Unfortunately many U.S. workers are educationally ill-prepared for this new world of work. In the early 1990s the U.S. Department of Education conducted its first national survey on adult reading, writing, and math skills (called the National Audit of International Literacy Standards). Its devastating results indicated that 90 million Americans lacked the necessary basic educational skills to maximize productivity at their current jobs or to be easily retrained for new, more high-tech employment. The U.S. Commerce Department also issued a report (1992) indicating that these educational skill deficits reduced workplace productivity by at least $300 billion each year. Unless this undereducated workforce is retrained, it may mean that many Americans will become the new peasants of the information age. Low skill, low wage jobs may be their only future.
Until recently such companies as IBM, AT&T, Sears, Xerox, and United Airlines implicitly guaranteed their workers a job for life. In exchange, people gave a company their complete loyalty, often placing it ahead of family or personal needs.
Worldwide economic, competitive, technological, political, and social changes have introduced a new era in which to survive and prosper; thus all businesses must become small, lean, and highly focused. Bureaucracy is being eliminated and middle management is shrinking.
Many business planners now see 250 to 500 people as the optimal work unit. Beyond that size people lose interest in the important touchstone-the customer, who has become the only source of business security. Customer loyalty must be constantly earned through outstanding performance. Business interest in total quality management (TQM) is a quest for a workable strategy that requires consistently better performance from every employee.
The business process re engineering movement of the 1990s is reshaping American business, often through the elimination of many middle managers. But the success of this strategy will largely depend on how well newly empowered supervisors and line workers are educated to maximize their individual talents. Strategic manpower planning requires training programs that are designed to foster workers' abilities to perform complex jobs through the development of abstract thinking, problem-solving, and comprehension skills (cognitive abilities).
Future managers, supervisors, and workers must learn how to rethink new solutions to the old ways of doing business. These total quality management, ISO 9000 (International Organization for Standardization), business process re engineering, team-building programs feature problem-solving, creative-ability, and cognitive-based learning. They are far more complex than past behavioral-based company training, and they will challenge both manager and worker alike to develop leadership for a tomorrow that maintains organizational competitiveness.

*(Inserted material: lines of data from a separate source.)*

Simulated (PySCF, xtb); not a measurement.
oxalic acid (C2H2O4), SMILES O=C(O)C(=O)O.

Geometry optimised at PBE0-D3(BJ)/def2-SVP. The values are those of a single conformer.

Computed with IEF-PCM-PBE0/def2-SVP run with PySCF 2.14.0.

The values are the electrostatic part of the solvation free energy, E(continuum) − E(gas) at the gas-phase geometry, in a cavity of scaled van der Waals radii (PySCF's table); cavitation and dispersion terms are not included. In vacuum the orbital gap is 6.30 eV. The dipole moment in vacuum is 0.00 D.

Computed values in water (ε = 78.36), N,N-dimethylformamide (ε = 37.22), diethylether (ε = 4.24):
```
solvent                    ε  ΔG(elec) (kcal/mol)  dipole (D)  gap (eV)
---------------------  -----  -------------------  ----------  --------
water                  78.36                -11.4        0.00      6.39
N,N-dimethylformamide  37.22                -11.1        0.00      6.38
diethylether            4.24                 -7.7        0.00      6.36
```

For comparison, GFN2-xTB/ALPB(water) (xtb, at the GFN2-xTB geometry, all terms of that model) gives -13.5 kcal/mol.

The organizational structure of the workforce for the year 2000 will most typically be smaller companies utilizing work teams. An employee will be viewed as a human resource who needs constant development. Individual employment will be very changeable and intermittent, driven by rapidly changing technology and the need for extensive continuing education. The training and development offered will be committed to lifelong learning that copes with these frequent changes. Employee motivation will become vested in these job changes and in enrichment that broadens daily work assignments.
THE FUTURE OF EDUCATION AT WORK
Societal changes in the next decades will be enormous. What are the occupational outlook and the new roles of trainers in the workplace? The entire world is now in the midst of a second industrial/technology revolution. Over the next thirty years, major scientific breakthroughs will significantly alter technology, the workplace, and daily life. International economic competitiveness will demand that America create and maintain a world-class, universal-worker educational system. If both employees and organizations are to thrive, training and development must become a force in strategic planning that educates all people to their highest potential. However, too often in contemporary business, "wisdom" and "creativity" are seen as opposites. Many managers view creative people as mavericks who do not quite fit into the corporate culture. They certainly are not the people who should be running the shop!
Yet many of these same managers have embraced quality as the competitive cure-all of the 1990s. A comparison of Crosby's fourteen steps, Deming's fourteen points, and Juran's seven points- all three of whom are experts in quality programs-finds a common call to expand training that promotes employee problem solving on the job. All three call for empowered work teams that can integrate a range of complex thinking tasks into their daily work activities. This quality "continuous improvement process" requires that people make decisions, analyze systems, investigate options, invent new processes, and classify, compare, and generally manipulate information. Increasing personal creativity has become the name of the game for American business.
The foundation of America's national wealth is really its human capital-people. Their knowledge, skills, and motivation remain the primary assets of any business. In 1987 William Wiggenhorn, noted, "We have documented the savings for the statistical process control methods and problem solving methods we have trained our people in. We are running a rate of return of about thirty times the dollar invested."
To offer this impressive rate of return for more companies, we must prepare more professional trainers for a dramatic increase in the technical retraining needed on an ongoing basis by every business sector. American business must seriously consider offering career education/school-to-work programs through local schools. These training programs will prepare the next generation of young people for the high-tech realities of the twenty-first century workplace.
Most of the modern consumer goods used by every American- the automobile, television, videocassette recorder, compact disc player, tape deck, and so on-were invented in the United States.